In this chapter we introduce iPoints, special intervention points, where the scientist or the user can interfere with the workflow execution, he or she can alter the workflow execution or change some parameter or filtering criteria. With these intervention points our aim was to enable already in the design phase of the workflow lifecycle to plan and insert intervention points. We also specified these iPoints in a language that was targeted to enable interoperability between four existing SWfMSs.

5.1 Related Work

5.1.1 Interoperability

In the past decay a lot of Scientific Workflow Management Systems have been developed that were designed to execute scientific workflows. SWfMSs are mostly bounded to one or more scientific discipline, thus they have their own scientific community and they all have their own language for workflow definition. While the business workflow community has developed its standardized, control-flow oriented language WS-BPEL Web Services Business Process Execution Language (WS-BPEL) (Jordan et al.2007), the scientists

community has not accepted it due to the data and computation intensive nature of scientific workflows. Their definition languages are therefore mostly targeted at modeling the data-flow between the individual workflow tasks with a strong focus on efficient data processing and scheduling (Plankensteiner thesis), so languages like AGWL (Fahringer, Qin, and Hainzer2005), GWENDIA (Montagnat et al.2009), gUSE (Peter Kacsuk2011), SCUFL (Turi et al.2007) and Triana Taskgraph (Taylor et al. 2003) all belong to the data-flow oriented category.

Because of the different requirement that were addressed by the various scientific communities, it is widely acknowledged that the creation of a single standard language for all users of scientific workflow systems is a difficult undertaking that will probably not succeed in being adopted by all communities given the heterogeneous nature of their fields and problems to solve.

The SHIWA project (2010-2012) (Team 2011) was targeted to promote interoperability between different workflow systems by applying both coarse- and fine-grained strategy.

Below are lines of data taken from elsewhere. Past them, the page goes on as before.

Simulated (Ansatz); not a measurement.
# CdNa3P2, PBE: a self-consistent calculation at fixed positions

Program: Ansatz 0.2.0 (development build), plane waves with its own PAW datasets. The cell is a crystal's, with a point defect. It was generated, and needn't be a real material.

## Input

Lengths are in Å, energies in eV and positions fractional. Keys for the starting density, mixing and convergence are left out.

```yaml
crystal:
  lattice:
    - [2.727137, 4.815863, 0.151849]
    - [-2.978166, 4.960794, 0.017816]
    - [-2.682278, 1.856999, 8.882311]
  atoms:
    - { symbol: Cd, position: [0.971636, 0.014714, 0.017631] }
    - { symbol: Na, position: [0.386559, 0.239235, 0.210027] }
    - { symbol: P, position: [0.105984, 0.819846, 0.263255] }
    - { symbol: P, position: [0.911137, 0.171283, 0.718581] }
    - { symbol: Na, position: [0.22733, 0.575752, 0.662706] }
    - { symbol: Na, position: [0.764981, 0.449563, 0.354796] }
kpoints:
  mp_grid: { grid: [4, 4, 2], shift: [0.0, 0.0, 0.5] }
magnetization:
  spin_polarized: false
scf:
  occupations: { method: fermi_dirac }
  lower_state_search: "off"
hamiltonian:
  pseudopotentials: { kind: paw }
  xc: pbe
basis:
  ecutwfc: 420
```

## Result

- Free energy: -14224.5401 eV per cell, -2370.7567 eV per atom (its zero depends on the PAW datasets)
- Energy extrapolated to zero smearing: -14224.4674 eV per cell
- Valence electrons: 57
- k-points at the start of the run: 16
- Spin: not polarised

The coarse-grained strategy (Terstyanszky et al. 2014) treats each workflow engine as distributed black boxes, where data being sent to preexisting enactment engines and results are returned. One workflow system is able to invoke another workflow engine through the use of the SHIWA interface, and the Shiwa Portal facilitates the publishing and sharing of reusable workflows. The fine-grained approach (Plankensteiner, Prodan, Janetschek, et al.2013) deals with language interoperability by defining and Interoperable Workflow Intermediate Representation (IWIR) language (Plankensteiner, Montagnat, and Prodan 2011) for translating workflows (ASKALON, P-Grade, MOTEUR and Triana) from one DCI to another, thus creating a cross-compiler for workflows. The aim of the fine grained interoperability was to realize interoperability at at two abstraction levels (abstract and concrete) between four European scientific workflow management systems (MOTEUR developed by the French National Center for Scientific Research (CNRS), ASKALON (Fahringer, Prodan, et al. 2007) from the University of Innsbruck, WS-PGRADE (Peter Kacsuk et al.2012) from the Computer and Automation Research Institute, Hungarian Academy of Sciences MTA SZTAKI), and Triana (Taylor et al.2003) from Cardiff University.

5.1.2 User-steering

As it was already mentioned in section 2 in the literature there exist several solutions to support dynamism at different granularity (dynamic resource allocation, advance and late modeling techniques, incremental compilation techniques, etc.). Obviously, most of them relates on monitoring the workflow execution or the state of the computing resources.

However, monitoring from the scientist’s perspective is also very important, moreover, data analysis and dynamic intervention is also an emerging need concerning nowadays scientific workflows (Ailamaki 2011). Due to their exploratory nature they need control and intervention from the scientist to conserve energy and time.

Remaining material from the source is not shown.